Fix ctranslate2 encoder conversion (#345) and memory leak in TokensAlignment (#344)

- Add fallback chain for StorageView to numpy conversion - Prune old tokens/segments after 5min to bound memory
2026-03-10 22:37:00 +01:00 · 2026-03-10 22:37:00 +01:00 · 451535d48f
commit 451535d48f
parent 8bc0937c46
2 changed files with 54 additions and 7 deletions
--- a/whisperlivekit/simul_whisper/simul_whisper.py
+++ b/whisperlivekit/simul_whisper/simul_whisper.py
@ -282,10 +282,20 @@ class AlignAtt(AlignAttBase):
            try:
                encoder_feature = torch.as_tensor(encoder_feature_ctranslate, device=self.device)
            except TypeError:
-                # Some numpy/ctranslate2 versions produce object_ dtype arrays; force float32
+                try:
-                arr = np.array(encoder_feature_ctranslate)
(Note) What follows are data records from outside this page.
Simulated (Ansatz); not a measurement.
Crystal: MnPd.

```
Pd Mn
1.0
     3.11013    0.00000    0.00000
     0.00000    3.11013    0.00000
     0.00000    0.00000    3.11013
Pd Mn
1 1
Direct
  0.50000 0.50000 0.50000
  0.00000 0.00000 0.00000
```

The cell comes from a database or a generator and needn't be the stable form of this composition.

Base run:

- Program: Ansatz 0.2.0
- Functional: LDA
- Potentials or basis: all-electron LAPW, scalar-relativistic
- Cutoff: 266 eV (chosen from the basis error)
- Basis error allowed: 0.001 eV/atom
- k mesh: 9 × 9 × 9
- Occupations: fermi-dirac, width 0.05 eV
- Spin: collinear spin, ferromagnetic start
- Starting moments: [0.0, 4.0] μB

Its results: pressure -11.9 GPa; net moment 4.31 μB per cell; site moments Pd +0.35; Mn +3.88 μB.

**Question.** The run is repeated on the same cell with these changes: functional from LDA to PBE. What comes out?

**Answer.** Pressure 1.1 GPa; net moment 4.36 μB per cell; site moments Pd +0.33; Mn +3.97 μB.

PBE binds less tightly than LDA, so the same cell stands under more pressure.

+                    arr = np.asarray(encoder_feature_ctranslate, dtype=np.float32)
-                if arr.dtype == np.object_:
+                except (TypeError, ValueError):
-                    arr = np.array(arr.tolist(), dtype=np.float32)
+                    arr = np.array(encoder_feature_ctranslate)
                    if arr.dtype == np.object_:
                        try:
                            arr = np.stack([
                                np.asarray(item, dtype=np.float32) for item in arr.flat
                            ])
                        except (TypeError, ValueError):
                            arr = np.array(
                                [[float(x) for x in row] for row in arr.flat],
                                dtype=np.float32,
                            )
                encoder_feature = torch.as_tensor(arr, device=self.device)
        else:
            mel_padded = log_mel_spectrogram(
--- a/whisperlivekit/tokens_alignment.py
+++ b/whisperlivekit/tokens_alignment.py
@ -5,15 +5,14 @@ from whisperlivekit.timed_objects import (ASRToken, Segment, PuncSegment, Silenc
                                          SilentSegment, SpeakerSegment,
                                          TimedText)
 _DEFAULT_RETENTION_SECONDS: float = 300.0
 class TokensAlignment:
    def __init__(self, state: Any, args: Any, sep: Optional[str]) -> None:
        self.state = state
        self.diarization = args.diarization
        self._tokens_index: int = 0
        self._diarization_index: int = 0
        self._translation_index: int = 0
        self.all_tokens: List[ASRToken] = []
        self.all_diarization_segments: List[SpeakerSegment] = []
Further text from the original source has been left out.